The Way to Linked Data
by Karen Coyle
Part II: Tools and Techniques
Talk given as ASIST webinar, March 15, 2011
In the first presentation we covered the concept of "triples". Triples are the basic building blocks of semantic web metadata. An important thing to note is that the left-hand element (the SUBJECT) and the middle or linking element (the PREDICATE) must be in the form of Uniform Resource Identifiers, or URIs. These cannot be represented as anything but identifiers. The right-hand element (the OBJECT) is different, however. It can take as values any data type.
The value of an object can be plain text, structured or typed text (such as dates or integers), a controlled list of terms from which to choose, or even a URI representing another thing or entity. (Note that the preference in SW implementations is to give URIs to each of the members of a controlled list. We'll see later why this is important.)
Any "thing" that has a URI can be used as a subject or object, and it is this characteristic that allows a web of data to form. Data that is not represented as a URI, however, forms a dead end in terms of linking. It is still valuable data and can be indexed, searched and displayed, but it has limitations in terms of linking.
Because of this you want to design your metadata to use URIs wherever possible. Some data, however, simply must be represented as text.
Semantic Web Fundamentals
The semantic web development at the World Wide Web Consortium (W3C) has already yielded a number of useful standards. I will present a few of the more common ones here.

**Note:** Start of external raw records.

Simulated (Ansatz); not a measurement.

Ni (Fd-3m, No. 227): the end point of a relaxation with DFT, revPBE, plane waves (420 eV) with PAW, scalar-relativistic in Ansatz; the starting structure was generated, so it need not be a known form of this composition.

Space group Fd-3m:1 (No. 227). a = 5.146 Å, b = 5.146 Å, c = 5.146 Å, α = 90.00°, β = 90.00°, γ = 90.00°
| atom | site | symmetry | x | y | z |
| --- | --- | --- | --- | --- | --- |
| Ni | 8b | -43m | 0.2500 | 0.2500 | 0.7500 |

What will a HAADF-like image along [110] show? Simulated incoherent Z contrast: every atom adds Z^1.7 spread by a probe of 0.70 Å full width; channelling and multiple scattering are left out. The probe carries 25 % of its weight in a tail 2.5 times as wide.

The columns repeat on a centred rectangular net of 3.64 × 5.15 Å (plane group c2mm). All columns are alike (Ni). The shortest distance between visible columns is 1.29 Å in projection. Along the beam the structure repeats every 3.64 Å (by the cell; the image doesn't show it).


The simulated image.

RDF - The Resource Description Framework. This is the basic standard for the semantic web, describing the data model that all of the other semantic web standards are built upon. RDF defines the concept of the triple and basic rules that allow this data to function in web space.
RDFs - The RDF Schema. The Framework is a set of rules but does not have an actual encoding. RDFs provides the coding so that RDF can be "made real" through applications.
RDFa - The article announcing Tim Berners-Lee's concept of the Semantic Web appeared in an issue of the Scientific American in 2001. This article described the SW as being coded data in web pages. RDFa allows you to include SW data in an XHTML page, consistent with that original vision. (Much linked data today is not found in web pages but has been exported from traditional data stores like DBMS's, and lives on the web without being related to specific web documents.)
OWL - Web Ontology Language. OWL obviously should have been named "WOL" but apparently no one liked that acronym. OWL specifically allows you to define your metadata in a way compatible with the SW. An "ontology" in SW-speak is the description of the knowledge space that your metadata will address. Using OWL you define your entities and all of your elements and relationships. You can include rules governing your data, such as the ones described above on the values that can be used, and some relationships between elements that will facilitate understanding your data in a heterogeneous, mixed-data environment like the Web.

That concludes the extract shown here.